Enoch Powell, who gave the infamous 'Rivers of Blood' speech fifty years agoAllen Warren

Last week, BBC Radio 4 came under criticism for broadcasting Enoch Powell’s ‘Rivers of Blood’ speech in full. Indeed, Dr Shirin Hirsch, one of the academics interviewed for comment on the speech, demanded that her contributions be removed on account of the fact that she was “disgusted by the way the BBC are promoting this.” Some critics, such as LBC pundit James O’ Brien, were particularly appalled that the speech was broadcast by the public service broadcaster, equating the BBC’s decision with providing a platform to right wing extremists.

However, having listened to the speech in full, I firmly believe that the BBC made the right decision, not least because, going forward, the BBC’s relevance and legitimacy depend upon its continued insistence on commissioning controversial content. The BBC and the programme’s presenter Amol Rajan (himself an immigrant from Kolkata) made sure to contextualise the speech so as to make clear that the program could only be construed as an endorsement of Powell’s views by someone who hadn’t listened. In truth, I only wish the BBC were a little more circumspect in the program’s promotion (the BBC did not make it clear that the actor Ian McDiarmid’s performance of the speech would be broken up with analysis from a range of commentators) and a little less tentative in its execution.

“Given that Powell’s speech introduced imagery which informs our politics today, there is no better time for the BBC to be broadcasting such a speech”

To be clear, my defence of the BBC is not derived from sympathy for Powell’s intolerance. I am the son of a commonwealth immigrant and I have demonstrably benefited from the race relations legislation to which Powell was so vehemently opposed. It’s just that in a week in which the children of the Windrush generation have been threatened with deportation despite living in Britain for over 45 years, we should not pretend that politicians sympathetic to Powell’s ideology do not occupy some very powerful positions. While active proponents of right wing extremism might be quiet for now, this does not mean that there aren’t some very extreme, and very right-wing, actions being taken by this government.

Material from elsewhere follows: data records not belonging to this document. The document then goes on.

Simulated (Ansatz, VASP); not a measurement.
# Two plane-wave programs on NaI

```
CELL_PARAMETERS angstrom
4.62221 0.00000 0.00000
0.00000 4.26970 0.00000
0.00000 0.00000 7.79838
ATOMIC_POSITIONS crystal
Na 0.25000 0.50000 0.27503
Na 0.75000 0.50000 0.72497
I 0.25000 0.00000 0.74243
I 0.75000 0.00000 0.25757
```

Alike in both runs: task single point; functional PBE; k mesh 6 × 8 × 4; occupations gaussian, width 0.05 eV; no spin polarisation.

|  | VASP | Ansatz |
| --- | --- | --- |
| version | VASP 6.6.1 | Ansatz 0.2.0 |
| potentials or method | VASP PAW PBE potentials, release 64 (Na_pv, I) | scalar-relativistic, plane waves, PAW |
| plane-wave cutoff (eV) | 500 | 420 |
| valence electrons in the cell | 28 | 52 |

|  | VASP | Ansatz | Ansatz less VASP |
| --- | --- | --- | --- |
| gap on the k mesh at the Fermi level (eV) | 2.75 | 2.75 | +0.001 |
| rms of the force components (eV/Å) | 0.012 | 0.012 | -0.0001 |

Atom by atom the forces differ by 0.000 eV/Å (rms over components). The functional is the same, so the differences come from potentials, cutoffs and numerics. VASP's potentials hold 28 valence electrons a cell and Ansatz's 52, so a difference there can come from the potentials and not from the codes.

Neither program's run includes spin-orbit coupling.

Regardless of what one thinks of Brexit, it would be churlish to deny the role that the immigration debate continues to play in the ongoing Brexit negotiations. Given that Powell’s speech introduced imagery which informs our politics today, there is no better time for the BBC to be broadcasting such a speech. As Peter Hain, a former Labour cabinet minister and anti-apartheid campaigner, said last week: “he [Powell] used this phrase ‘we’re becoming strangers in our own country’...it was that kind of sentiment coming off the doorstep [during the EU referendum].”

Therefore, it is a shame that, for younger Britons, Powell is almost an irrelevance. According to polling commissioned by British Future, less than a fifth of under-34s (18%) can pick Powell’s name from a list when asked who is associated with the phrase “rivers of blood”, compared with 82% of those aged over 65. British liberals should be clamouring for Powell and his legacy to be under the spotlight once more for the speech represents the dirty laundry of those who unironically argue that “political correctness has gone mad”. We should air it just as the BBC aired Powell’s immortal phrase “in this country, in 15 or 20 years’ time, the black man will have the whip hand over the white man.”

Returning to the present, last week (and the last fours years since the passage of the 2014 Immigration Act) saw the Windrush generation fail so spectacularly that the government have actually apologised for mishandling the situation. On Monday, i News reported that the government’s startling insensitivity stretched to the production and distribution of a memo telling those being deported or removed from the UK to Jamaica to put on a local accent to avoid attracting “unwanted attention”. Given that the government has long had the ability to grant indefinite leave to remain to those whose presence in the country may be technically questionable but socially desirable, the government’s persistence can only be put down to cruelty or incompetence. Either way, Alastair Campbell is correct to note that the government’s inability to properly document these persons does not augur well for the millions of changes to immigration status that will be engendered by Brexit.

Another of Powell’s contemporaries, Harold Wilson, once said that “a week is a long time in politics,” and this past week has demonstrated three crucial things. First is that we still live with the legacy of Enoch Powell, a politician who was ostracised in his lifetime but who has had a greater impact upon British Politics than the establishment figures who shunned him. Following the speech, in which Powell expressed support for the repatriation of immigrants, denunciations appeared in newspaper editorials attacking his “appeal to racial hatred” and Edward Heath put paid to Powell’s political ambitions by casting him out of the shadow cabinet.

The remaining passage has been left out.